Local Models

Lattis serves local models through two engines: a bundled llama-server (llama.cpp) for GGUF models, and an optional mlx_lm.server for MLX models on Apple Silicon.

GGUF models (llama-server router)

Lattis runs llama-server in router mode as a child process. The router keeps several models resident at once and swaps the least-recently-used out when you exceed the resident limit, so switching models is fast.

Download from the Library

In the app’s Library, pick a model and download it. Weights are pulled directly from Hugging Face — no API token required for the curated catalogue. Each model lives in its own folder under the data directory (see Configuration & Storage).

You can also add a custom model by providing one or more direct GGUF URLs.

Resident set & swapping

The router loads a model on first use and keeps it resident. The maximum number of resident models is configurable; beyond it, the least-recently-used model is evicted. The set that was resident at shutdown is restored on the next start, so the system comes back into the same state.

MLX models (Apple Silicon)

If Apple’s mlx_lm is installed, Lattis serves MLX models through an mlx_lm.server child process, Metal-accelerated. MLX is detected at startup — when it isn’t available, MLX models are simply hidden.

Today a single MLX model is served at a time; loading another swaps it.

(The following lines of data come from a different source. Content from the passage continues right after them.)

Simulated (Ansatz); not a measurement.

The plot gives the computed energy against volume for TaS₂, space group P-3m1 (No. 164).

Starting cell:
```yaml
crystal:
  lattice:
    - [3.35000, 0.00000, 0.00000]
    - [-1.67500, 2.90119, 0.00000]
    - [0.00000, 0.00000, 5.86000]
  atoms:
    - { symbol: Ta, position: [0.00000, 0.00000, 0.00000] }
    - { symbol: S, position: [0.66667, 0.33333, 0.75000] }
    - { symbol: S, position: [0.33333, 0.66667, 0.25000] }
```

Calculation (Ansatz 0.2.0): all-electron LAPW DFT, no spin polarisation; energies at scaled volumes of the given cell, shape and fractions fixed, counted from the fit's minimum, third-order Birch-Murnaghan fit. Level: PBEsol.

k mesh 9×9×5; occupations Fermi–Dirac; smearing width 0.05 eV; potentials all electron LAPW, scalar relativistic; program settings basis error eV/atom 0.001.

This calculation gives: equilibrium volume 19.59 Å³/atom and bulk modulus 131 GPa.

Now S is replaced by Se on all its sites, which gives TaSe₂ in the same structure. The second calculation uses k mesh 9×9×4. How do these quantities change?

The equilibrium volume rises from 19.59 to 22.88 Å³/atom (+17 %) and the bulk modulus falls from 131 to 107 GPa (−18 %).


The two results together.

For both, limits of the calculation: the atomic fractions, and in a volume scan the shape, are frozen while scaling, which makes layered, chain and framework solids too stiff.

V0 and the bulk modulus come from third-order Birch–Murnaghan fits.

See Installation for setup and how Lattis locates a suitable Python interpreter.

Serving controls

You can drive the router from the Control API (the GUI uses the same endpoints):

# Load a model into the router
curl -X POST http://127.0.0.1:1234/control/load \
  -H 'Content-Type: application/json' -d '{"id":"qwen3-4b-instruct-2507"}'

# Unload it
curl -X POST http://127.0.0.1:1234/control/unload \
  -H 'Content-Type: application/json' -d '{"id":"qwen3-4b-instruct-2507"}'

Local and connected-cloud models appear together in GET /v1/models. Use a model by passing its id as the model field on any request — see the Public API.